Once Upon a November: Footprints of Alexander Dodge

October 25, 2019

When "Anastasia" rolls into town to light up the ASU Gammage stage late this fall, it will be a homecoming of sorts. The acclaimed set designer for the Broadway production, Alexander Dodge, spent his formative years here. While growing up on the Taliesin West grounds and romping around ASU Gammage and the campus’s birthday cake-like music building, Dodge's own designing brain was incubating. 

"My father was working with Frank Lloyd Wright, so I spent time growing up both at the Gammage and the music school’s building sites," Dodge said of his ten Arizona years. "It was a crazy and magical time. We used the interns’ abandoned shelters [at Taliesen West, where Dodge's father is still working] as our play forts." Download Full Image

As a teenager, Dodge performed in Tempe piano competitions that were located at the new music building on campus. He recalls that the competitions were nerve-wracking, but the breathtaking scene could calm his jitters.

"It was the enchanting view. The competitions were held on the rooftop terrace," he said of the serene setting.

Thinking about what kind of impact his remarkable, early experiences in the Valley may have had on his career, Dodge said, "I guess I learned how to see, how to look at things. I developed my own philosophy of designing from the inside out.  For a set designer, that means I think a lot about things like, ‘What are the characters who occupy this space thinking? Feeling? Doing?"

He asked those kinds of questions when he designed his Tony-nominated “A Gentleman's Guide to Love and Murder" set, a show we at ASU Gammage laughed through a few seasons back. He also used that mindset as he tinkered with how to depict "Anastasia"’s story. It's a tale that traverses not just different countries, but that bridges huge social gaps, too, as its lush story chugs along.

"We needed a world that unified Russia and France, a world in an envelope. It needed to become its own breathing, living machine," Dodge explained. "LED screens and other media, technology that wasn’t feasible even a few years ago--say, when we designed "Gentleman's Guide" — helped create new effects."

Dodge noted the train car scene, when Anastasia, Dimitry and Vlad are traveling from Russia to France--during a song called "Learn to Do It"--was his biggest challenge. The scene developed into a visually stunning presentation of silhouettes and steam and mesmerizing juxtapositions.
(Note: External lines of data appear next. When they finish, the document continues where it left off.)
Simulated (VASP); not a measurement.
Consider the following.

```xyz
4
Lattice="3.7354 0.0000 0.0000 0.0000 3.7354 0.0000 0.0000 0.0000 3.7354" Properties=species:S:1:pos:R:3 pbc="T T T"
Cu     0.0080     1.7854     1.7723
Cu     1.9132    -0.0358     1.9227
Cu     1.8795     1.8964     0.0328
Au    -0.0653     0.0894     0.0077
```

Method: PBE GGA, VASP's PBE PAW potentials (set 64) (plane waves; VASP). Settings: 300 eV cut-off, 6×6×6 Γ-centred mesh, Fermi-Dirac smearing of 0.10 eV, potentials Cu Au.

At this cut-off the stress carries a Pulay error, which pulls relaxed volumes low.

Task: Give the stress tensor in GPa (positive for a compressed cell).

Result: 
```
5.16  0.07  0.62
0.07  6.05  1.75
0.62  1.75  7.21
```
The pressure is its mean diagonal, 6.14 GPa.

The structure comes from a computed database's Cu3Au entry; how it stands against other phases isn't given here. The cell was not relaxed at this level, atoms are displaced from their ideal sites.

"I took that challenge on head first. It was one of my ways in [to the approach he developed for the whole show]," Dodge said. "The number is a trio that jumps from person to person. It’s cinematic, like we’re in a movie peeking into different windows. The train car starts to spin on stage while projections of a train are coming straight at you. Next, you're seeing through the side of the car.  Once we solved the train car, the rest was more standard."

Part of Dodge's inspiration came from firsthand observation. He soaked in classical architecture at its source.

“Oddly enough, I was on location in France. It was sort of a three birds with one stone experience,” said Dodge.

The France trip allowed him to research and work on not just "Anastasia." He was also designing the opera "Ghost of Versailles" and Disney’s stage musical, "The Hunchback of Notre Dame." Though Russia was not on his travel itinerary, Dodge was able to make the country-hopping on stage flow seamlessly.

“There are so many similarities and elements that are the same.... Maybe because the Russians took their ideas from France,” Dodge said wryly.

He described the show's palette as "nuanced and subtle," though he's also attracted to the power of saturating the stage in opulent reds at one point when the scene smoothly transforms into a Paris nightclub.

The central feel, however, he described by saying, "There’s a metaphysical element in the naturalistic pale blue of Monet. It calls up a dream palace or the cloud of a fairytale." 

When Dodge thinks of "Anastasia" playing at ASU Gammage, he appreciates that the necessary changes for the tour are aimed at getting intimacy and immediacy into bigger houses. It has become a "taller, grander" show than New York's smaller Broadhurst Theatre would allow.

"Definitely the essence and the feel of the Broadway show is present," Dodge said about the majestic settings that include a Russian palace. "Because the houses on tour are bigger, we were able to add an extra three feet to the towering arches, making it even more palatial.”

As our calendars turn away from October and we find the way to our seats, we'll remember the Taliesin West boy who became Set Designer Alexander Dodge for "Anastasia." The Prologue's lyrics, rather than "December," will remind us that ASU Gammage itself helped inspire the show's set that came to us 'Once Upon a November.'  

"Anastasia" will premiere on the ASU Gammage stage Oct. 29 through Nov. 3. Tickets are on sale now!

This article was written by Jennifer Haaland and was posted in ASU Gammage's "Inner Circle" magazine vol. 24.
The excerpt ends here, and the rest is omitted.